1820 Innerleven Golf Club

Innerleven Golf Club was founded on February 29, 1820 when 15 golfers drew up their first rules. Initially, the name of the club seems to have been Inverleven Golfing Society, referring to the old name of Innerleven.  Originally members were required to wear a jacket of King Charles tartan when competing for any prize. By 1866, the name had become Innerleven Golf Club.

The first captain was R Black.

They played on Dubbieside, which was on the south/west of the River Leven, and does not exist any more. Dubbieside initially consisted of five holes but was soon extended to nine, though play for the silver medal was over 15 holes. The members also drew up 12 rules of play.

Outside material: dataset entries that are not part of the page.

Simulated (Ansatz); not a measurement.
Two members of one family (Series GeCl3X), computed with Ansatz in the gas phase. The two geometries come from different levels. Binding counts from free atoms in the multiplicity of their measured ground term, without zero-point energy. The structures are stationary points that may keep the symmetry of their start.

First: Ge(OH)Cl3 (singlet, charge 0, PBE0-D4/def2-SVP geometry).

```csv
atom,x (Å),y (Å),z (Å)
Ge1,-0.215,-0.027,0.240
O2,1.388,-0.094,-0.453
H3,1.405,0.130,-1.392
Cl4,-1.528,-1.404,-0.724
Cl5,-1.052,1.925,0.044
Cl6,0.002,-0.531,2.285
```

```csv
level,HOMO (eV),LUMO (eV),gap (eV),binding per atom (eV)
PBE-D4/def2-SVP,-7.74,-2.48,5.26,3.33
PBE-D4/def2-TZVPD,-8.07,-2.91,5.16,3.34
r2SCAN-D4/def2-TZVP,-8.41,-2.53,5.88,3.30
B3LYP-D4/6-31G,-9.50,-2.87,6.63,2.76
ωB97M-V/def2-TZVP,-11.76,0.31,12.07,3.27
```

The Dubbieside Links, in 1848, was reputedly the place where Allan Robertson and Old Tom Morris first saw play with the Gutta Percha ball, the replacement of the feathery. It is reported that the song, “In praise of Gutta Percha” was sung at the Spring Meeting Dinner that year. Old Tom embraced the new ball. Allan Robertson did not.

Innerleven Dubbieside Clubhouse

Innerleven clubhouse at Leven built 1894 with bunker at 18th green

The Dubbieside course had 18 holes by 1866, which would have qualified it as the third oldest 18-hole course in the world. Unfortunately, by 1866, industrialization and the new railway lines encroached on the ground and the minutes report that at the Autumn Meeting of 1867, the club decided to play on “the popular green” at Leven. The Dubbieside course was abandoned, and later the Methil power station was built on the site, though it too has been demolished some years ago. The entry for the The Golfers Year Book for 1866 is now a fond memory of the course.

Innerleven Dubbieside

The Dubbieside Links is the only early Scottish 18-hole course of the oldest 18, found in this research, of which no part is still playable. However Innerleven and Leven are fortunate that the alternative Leven Links became 18 holes at the time they moved, which means that they do not lose position in the list of 18-hole courses and the Leven Links, started in 1846 are only a few places below where Dubbieside would have been at 1820 in the list of oldest golf courses. No other club has been this fortunate in their déménagement.

Further details of Dubbieside can be found at Golf’s Missing Links.

Shortly after they moved, in 1870, Innerleven became involved in organising the 'Amateur Champion Medal' competition, believed to the be the oldest open amateur stroke-play completion in the world. They also took a prominent part in managing the Links and by 1876, Innerleven was effectively running the Links with contributions towards the upkeep from the other two Leven clubs.  At this time, the club sublet rooms above the premises of the golf club-maker Alex Patrick, but in 1894 they built a new clubhouse, seen above, on ground they purchased beside the eighteenth green.

When Innerleven’s membership declined in the mid-1950s, they amalgamated with Leven Golf Club to form the Leven Golfing Society on 1st September 1, 1957, using the Innerleven clubhouse. The Leven Golfing Society and the old Innerleven clubhouse are still there today, playing the Leven Links, radically redesigned in 1909 when the old course was split into two with Lundin taking half the course to form their own.